Odissi dance, the way it is transformed and how it goes up; a critical view

By Leela Venkataraman

Even as confirmed traditionalists in Dance keep arguing against changes, we all realize that change as time passes on, is inevitability.  Odissi as we know it to-day acquired its classically prescribed form only in the late fifties. Over the half century that one has watched this dance acquire a presence in several parts of the world, one also has noticed changing trends creeping in – particularly during the last decade, since the last of the founding Gurus departed from the scene. Observing this aspect in the twenty-fifth Kelucharan Mohapatra awards festival which unfolded at Bhubaneswar’s  Rabindra Mandap over a week was ideal, for one was treated to Odissi groups based within Odisha – unlike other years when troupes from outside were invited to participate. It was significant that with the pre- eminent Guru’s life size portrait and panels dominating every part of available space, one became  particularly alive to how much of what he had set down still dictated Odissi, or did not.
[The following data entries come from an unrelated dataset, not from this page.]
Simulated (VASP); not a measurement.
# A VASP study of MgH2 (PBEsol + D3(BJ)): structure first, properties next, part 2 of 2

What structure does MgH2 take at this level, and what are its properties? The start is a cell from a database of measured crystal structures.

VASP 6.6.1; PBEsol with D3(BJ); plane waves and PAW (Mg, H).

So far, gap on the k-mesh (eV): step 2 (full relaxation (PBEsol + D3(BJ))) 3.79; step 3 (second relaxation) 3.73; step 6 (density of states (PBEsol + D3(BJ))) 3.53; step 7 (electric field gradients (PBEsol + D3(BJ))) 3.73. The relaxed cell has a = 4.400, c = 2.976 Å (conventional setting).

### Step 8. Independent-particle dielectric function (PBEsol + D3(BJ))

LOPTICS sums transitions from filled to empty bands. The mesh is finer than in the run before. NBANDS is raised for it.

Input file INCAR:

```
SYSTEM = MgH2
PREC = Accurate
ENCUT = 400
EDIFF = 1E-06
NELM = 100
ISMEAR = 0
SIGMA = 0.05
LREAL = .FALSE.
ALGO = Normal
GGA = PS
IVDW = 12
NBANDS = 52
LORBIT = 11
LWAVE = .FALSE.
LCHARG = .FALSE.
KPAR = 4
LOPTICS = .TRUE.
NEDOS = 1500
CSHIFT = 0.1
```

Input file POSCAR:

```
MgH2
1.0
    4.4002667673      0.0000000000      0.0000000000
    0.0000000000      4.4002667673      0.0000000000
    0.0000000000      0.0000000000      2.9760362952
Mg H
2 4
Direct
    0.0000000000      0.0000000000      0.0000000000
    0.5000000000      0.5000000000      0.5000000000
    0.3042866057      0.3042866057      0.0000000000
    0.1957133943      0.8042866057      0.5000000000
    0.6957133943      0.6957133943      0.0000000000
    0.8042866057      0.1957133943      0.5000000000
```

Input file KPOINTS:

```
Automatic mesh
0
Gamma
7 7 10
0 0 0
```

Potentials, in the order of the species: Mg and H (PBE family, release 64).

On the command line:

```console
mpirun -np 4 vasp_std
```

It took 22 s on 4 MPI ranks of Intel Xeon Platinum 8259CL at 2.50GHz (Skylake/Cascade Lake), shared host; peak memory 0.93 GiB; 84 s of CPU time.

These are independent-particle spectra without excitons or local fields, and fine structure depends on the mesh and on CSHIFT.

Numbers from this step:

Reminded of how the Jayantika discussions emphasized the Chauka , one could clearly see that the half seated posture with knees turned out with legs apart so that the body took almost a square posture, is now in many cases becoming an araimandi like posture of Bharatanatyam. In fact the strongly assertive square posture, with the lyrical tribhangi position as the two main stylistic concerns of the style, for this critic appeared like a constant interaction between contrasting bodily attitudes giving the dance its special flavor and to watch the Kelucharan school of Srjan too without the big plié (Half seated posture with knees bent sideways) was surprising. But one realizes as one interacts with the dancers that the square half seated posture restricts the ability for quick movement which in today’s performance spaces, becomes necessary. Also many in the past complained that such a broad plié, in course of time led to back problems. “A posture where the legs are not as close as in Bharatanatyam, but more apart – (a kumbha or pot like position) without being a square is what Odissi requires”, one of the competent dancers summed up in an interaction with this writer on this point. In the Debaprasad school the Chauka is still prevalent and this school uses a lot of bhramari, both clockwise and anti – clockwise. A point one frequently noted was how it is the rare dancer who maintains the half-seated position at the same level, while taking a circle. Generally one sees the dancer having the chauka position at start and in the end after completing the circle, with the turning movement taken by an elevated body more in the upright position.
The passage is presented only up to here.